Dick Grasso was hanging out at his spacious Locust Valley home, as he does most mornings these days, when the news hit: Hank Paulson, the head of Goldman Sachs, had been tapped by President Bush to be Treasury secretary. For Grasso, this was a double insult. First, this was a job he was supposed to have been on the short list for, before his ouster as chairman and chief executive of the New York Stock Exchange in 2003. Back then, Grasso was basking in a heroic glow for quickly reopening the stock exchange after 9/11.

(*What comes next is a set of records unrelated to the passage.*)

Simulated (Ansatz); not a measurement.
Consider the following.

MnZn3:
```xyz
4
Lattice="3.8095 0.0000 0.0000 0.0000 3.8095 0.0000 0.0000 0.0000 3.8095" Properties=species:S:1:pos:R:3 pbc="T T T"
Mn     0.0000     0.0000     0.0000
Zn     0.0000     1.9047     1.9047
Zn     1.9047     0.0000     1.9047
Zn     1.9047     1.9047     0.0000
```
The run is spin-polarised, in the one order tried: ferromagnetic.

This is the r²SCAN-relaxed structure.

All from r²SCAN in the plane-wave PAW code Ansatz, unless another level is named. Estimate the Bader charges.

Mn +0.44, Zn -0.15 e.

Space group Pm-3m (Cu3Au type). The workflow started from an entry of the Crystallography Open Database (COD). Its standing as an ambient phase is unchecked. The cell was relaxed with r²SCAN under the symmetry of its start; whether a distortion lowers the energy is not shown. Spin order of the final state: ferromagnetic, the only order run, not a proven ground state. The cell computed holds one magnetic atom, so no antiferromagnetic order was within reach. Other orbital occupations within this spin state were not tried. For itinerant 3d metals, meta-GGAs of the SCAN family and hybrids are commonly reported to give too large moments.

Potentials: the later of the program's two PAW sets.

Second, there was the fact that Paulson, a former NYSE board member, had led the charge to have Grasso removed after it emerged that he had stashed away a pay package worth $187.5 million. That, in turn, led to the predicament that Grasso has been stuck in ever since: a lawsuit filed by New York State attorney general Eliot Spitzer to recover a chunk of the $140 million that Grasso was paid in 2003, now scheduled to go to trial on October 30.
In the not-so-distant past, Grasso didn’t have many nice things to say about Paulson, referring to him at one point as a “snake” for secretly plotting his overthrow. But that was the old Grasso. The day after Paulson’s nomination, the new Grasso called his former nemesis to congratulate him. Despite a deluge of well-wishers, Paulson answered the call, and the two chatted for about five minutes. Paulson at one point remarked that the Spitzer suit should have been settled long ago. Grasso just laughed, wished Paulson good luck, and hung up.
According to a source at Goldman, Paulson was surprised by the call, but he shouldn’t have been: What made Grasso so effective for so long on Wall Street was his ability to put aside personal grudges in favor of institutional well-being. This time, of course, the institution is himself. The new Grasso is trying to move beyond bitterness and use his considerable skills as a salesman to make the case for his professional comeback. Whatever it might turn out to be—“Maybe it will be something in financial services, maybe not,” he says vaguely—burying the hatchet with the next Treasury secretary is certainly a meaningful step in the process.
More than that, though, Grasso is intent on proving to his critics—including not just Paulson, but all those NYSE board members who voted for his ouster after the pay package was first revealed and the chorus of detractors who have emerged since—that they were wrong to throw him out of office, wrong to suggest that he wasn’t worth the money, wrong to imply there was anything sneaky in the way he amassed it. “Being chairman of the stock exchange was the best job I ever had and the only job I ever wanted,” he says. “But having the experience of being thrown out the door the way I was means I have to come back. Had I retired in the normal way, maybe things would be different. But I was drop-kicked out the door, and now I have to prove that my career wasn’t a fluke or an outlier, that I really do have some talent.”
Of all the corporate downfalls of the past few years, perhaps none has been as tragic as Grasso’s—if for no other reason than it could have been so easily avoided. Grasso’s rise was the kind of success story that people like to believe in. He started as a clerk at the exchange in 1968, a zhlubby underachiever in thick glasses and a cheap suit, and by the time the size of his compensation package leaked in the spring of 2003, he was the unrivaled king of “the Club,” as the exchange is known. Despite his stature, though, it was still shocking for many to discover just how much he was making—more than $30 million in 2001, most of which was deferred into his retirement account. Grasso was attempting to collect much of this account as he negotiated a new contract.
Within a few months of the leak, Grasso’s career unraveled. On September 17, 2003, exactly two years from the day he triumphantly reopened the stock exchange after 9/11, a sullen Grasso was caught on-camera leaving the Club for good.
The conventional wisdom on Wall Street at the time was that Grasso would be allowed to keep his money and quietly slip away. After all, he hadn’t stolen anything. But that’s not what happened. New leadership at the NYSE launched an investigation into his pay package, produced a report that was highly critical of him, and handed it over to both the Securities and Exchange Commission and Spitzer. Even though the SEC was the stock exchange’s primary regulator, and its new chairman, Bill Donaldson, was no friend, the commission decided against intervening. Spitzer had other ideas. He launched his own inquiry and charged Grasso under a little-known state law that says that the officers of not-for-profits must be compensated in a “reasonable” fashion.